I've implemented a modified version of the UAX 29 word breaking rules using re2c. It's not that complex, but it does use unicode character classes, which can be lengthy.

Unfortunately, the generated file is 120,000 lines long, and it has slowed my compile time from 5 seconds to more than a minute.

What, in general, is the right way to reduce the size of this file? I saw there was a simple trick in #399, but this may be less simple.

I've attached the file itself. Excuse the odd formatting; it's an adaptation of an Antlr file.

uax29.txt

I don't see any simple change that could make this a lot faster, but here is a few ideas:

  • Don't use counted repetition; replace {2,7} with + and check the sequence length as a post processing step, if needed.

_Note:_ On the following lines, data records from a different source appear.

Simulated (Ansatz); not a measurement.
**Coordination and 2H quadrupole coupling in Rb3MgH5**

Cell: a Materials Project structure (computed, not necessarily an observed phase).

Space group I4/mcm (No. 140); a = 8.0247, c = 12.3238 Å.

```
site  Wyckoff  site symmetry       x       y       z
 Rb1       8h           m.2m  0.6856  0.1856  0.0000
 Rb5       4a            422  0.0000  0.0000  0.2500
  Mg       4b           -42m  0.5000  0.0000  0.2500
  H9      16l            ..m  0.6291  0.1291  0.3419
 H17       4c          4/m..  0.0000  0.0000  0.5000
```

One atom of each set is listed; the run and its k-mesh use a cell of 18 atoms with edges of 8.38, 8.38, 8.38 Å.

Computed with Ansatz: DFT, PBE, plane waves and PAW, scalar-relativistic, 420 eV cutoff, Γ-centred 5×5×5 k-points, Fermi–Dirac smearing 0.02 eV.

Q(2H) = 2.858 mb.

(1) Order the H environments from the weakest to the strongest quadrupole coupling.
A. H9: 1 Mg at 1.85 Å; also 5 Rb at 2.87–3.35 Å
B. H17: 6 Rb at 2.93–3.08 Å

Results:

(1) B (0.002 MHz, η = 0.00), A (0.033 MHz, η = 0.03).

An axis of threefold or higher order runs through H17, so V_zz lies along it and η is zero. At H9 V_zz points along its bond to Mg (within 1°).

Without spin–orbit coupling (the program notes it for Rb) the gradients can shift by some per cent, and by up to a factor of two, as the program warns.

  • Make HYPHENATED_WORD and SOFT_HYPHENATED_WORD one rule defined as (AHLETTER|NUMERIC)+ (HYPHEN | SOFT_HYPHEN) (AHLETTER|NUMERIC)+. If you need to distinguish them, add a tag only on one side of alternative: HYPHEN | @t SOFT_HYPHEN and check if the tag is set in semantic action.

  • To mitigate the problem now, compile this file with -O1 not -O2.

Generally there is a technique to split the lexer block into multiple blocks, where the main block checks a non-repeating unique prefix and dispatches to other blocks, which are specific to each lexeme kind and handle repetiiton. I'm not sure if it can be applied in this case.

I will have another look later. Are these the rules you are referring to?

Replacing counted repetition got the line count down from 120,000 to 96,000.

Combining the hyphenated terms reduced it from 96,000 to 67,000.

Getting rid of WORD_WITH_EXTENDERS, which are rare, got it to 53,000.

By -01 and -02 you mean C compiler flags? Sorry, I should have specified that I'm generating Rust.

Yes, those are the UAX 29 rules. The lexer is a heavily modified version of it.

Thanks for your help on this.

By -01 and -02 you mean C compiler flags? Sorry, I should have specified that I'm generating Rust.

I thought there must be similar optimization options for rust, and they will have the same effect on compile time since clang and rustc are both based on llvm.

[ ... ] got it to 53,000.

Is this enough to reduce compile time?

Is this enough to reduce compile time?

Yes, it's tolerable now. Lexing performance is actually pretty good.

Is it possible to analyze to see what's generating most of the code?

Is it possible to analyze to see what's generating most of the code?

There is no tool to do that, but you can comment out rules (or parts of regular expressions) one at a time and see how it affects output size. It may be not a single rule, but a combination of them. Typical bad case is two overlapping rules that use some form of repetition (e.g. the combination of x{n} and y* where x and y overlap means that the star has to be unfolded at least n times in the automaton). Typical good case is when rules have distinct prefixes, so their "tails" are independent.